Opposition urges Lee government to keep election pledge


Legislators on Monday continued to uphold their regional interests over the location of the envisioned multi-trillion-won science-business belt and pounded the government with questions on the safety of nuclear power plants.

Opposition lawmakers called on the Lee Myung-bak administration to stick to the president’s campaign pledge to locate the science complex in Chungcheong while ruling party assemblymen hailing from the southeastern region of Yeongnam (Busan, Daegu and Gyeongsang provinces) slammed the recent cancellation of a plan to build an international airport there.

The government announced late last month its decision to ditch the airport project in the southeast, pouring cold water on Yeongnam’s politicians and local administrations who had been competing to win the airport a month ahead of the April 27 by-elections.

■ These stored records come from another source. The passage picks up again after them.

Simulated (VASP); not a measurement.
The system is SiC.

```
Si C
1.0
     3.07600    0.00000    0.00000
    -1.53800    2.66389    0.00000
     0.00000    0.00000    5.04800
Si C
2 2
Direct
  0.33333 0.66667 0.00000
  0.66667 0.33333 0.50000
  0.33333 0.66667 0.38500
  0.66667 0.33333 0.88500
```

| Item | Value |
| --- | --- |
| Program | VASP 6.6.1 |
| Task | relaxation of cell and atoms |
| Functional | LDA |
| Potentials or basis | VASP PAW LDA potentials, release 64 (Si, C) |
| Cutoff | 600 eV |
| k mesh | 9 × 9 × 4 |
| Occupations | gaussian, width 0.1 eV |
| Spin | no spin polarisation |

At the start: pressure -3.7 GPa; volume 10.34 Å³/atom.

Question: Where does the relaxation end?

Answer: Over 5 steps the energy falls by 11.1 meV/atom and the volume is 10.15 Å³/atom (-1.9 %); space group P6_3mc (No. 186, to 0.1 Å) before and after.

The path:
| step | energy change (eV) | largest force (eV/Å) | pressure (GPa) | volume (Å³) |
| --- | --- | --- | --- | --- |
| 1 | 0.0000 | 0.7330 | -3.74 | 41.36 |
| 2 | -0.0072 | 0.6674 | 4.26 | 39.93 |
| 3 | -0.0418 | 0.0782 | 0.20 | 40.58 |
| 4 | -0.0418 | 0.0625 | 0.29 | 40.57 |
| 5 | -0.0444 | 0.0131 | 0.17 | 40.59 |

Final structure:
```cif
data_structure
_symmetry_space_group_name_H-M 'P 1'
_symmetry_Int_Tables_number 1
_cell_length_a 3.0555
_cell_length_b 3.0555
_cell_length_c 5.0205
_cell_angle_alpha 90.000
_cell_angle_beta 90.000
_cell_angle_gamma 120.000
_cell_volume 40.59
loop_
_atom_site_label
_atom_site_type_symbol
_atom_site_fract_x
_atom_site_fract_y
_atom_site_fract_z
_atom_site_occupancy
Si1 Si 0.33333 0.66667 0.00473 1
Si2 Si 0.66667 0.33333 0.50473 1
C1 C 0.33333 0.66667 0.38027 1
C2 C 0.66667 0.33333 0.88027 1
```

All eyes are now on where the proposed research and development facilities including a basic sciences research institute and a heavy ion accelerator would go.

President Lee said a panel headed by his science minister and consisting of related vice ministers and scientists will make the decision within the first half of this year. Lee’s chief-of-staff Yim Tae-hee last week denied news reports that the research institute and the heavy ion accelerator may be built in two different towns.
Education Minister Lee Ju-ho answers a question from a lawmaker at the National Assembly on Monday. (Yonhap News)
Education Minister Lee Ju-ho answers a question from a lawmaker at the National Assembly on Monday. (Yonhap News)

Under a special law, the international science-business belt consists of “bases” for basic research and development, and “functional zones” for applied research, R&D and business facilities. Some politicians say branches of the basic sciences R&D institute should go to different regions, but nothing about the branches is mentioned in the law.

All opposition legislators from Chungcheong urged the government during a parliamentary interpellation session Monday to keep Lee’s election pledge.

Main opposition Democratic Party’s Rep. Yang Seung-jo disclosed a video clip of ruling Grand National Party leader Ahn Sang-soo vowing to locate the science belt in Chungcheong during last year’s by-election campaign in Cheonan, South Chungcheong Province.

Minor Liberty Forward Party’s Rep. Lee Myung-soo said the government “must implement a (campaign) pledge that it prepared for and publicly announced.”

The Lee administration last year said it will locate the science belt in South Chungcheong Province as an alternative to the scheduled relocation of government ministries there. But ever since the attempt to revise the Sejong administrative town scheme was rejected by the National Assembly in July, politicians from other parts of the country have eyed the high-tech facilities.

Also during the parliamentary session Monday, Prime Minister Kim Hwang-sik said his government cannot scrap its policy to develop nuclear power as a main source of energy.

“It is necessary to make efforts to develop renewable energy sources and we must be cautious about nuclear power plants, but it is difficult to give up or alter policies (on nuclear power),” Kim said in response to a lawmaker’s assertion that Seoul should review its energy policies that rely heavily on nuclear power.

About the GNP’s planned legislation to set up a government committee dedicated to nuclear safety, Science Minister Lee Ju-ho said Seoul was considering making it a presidential panel.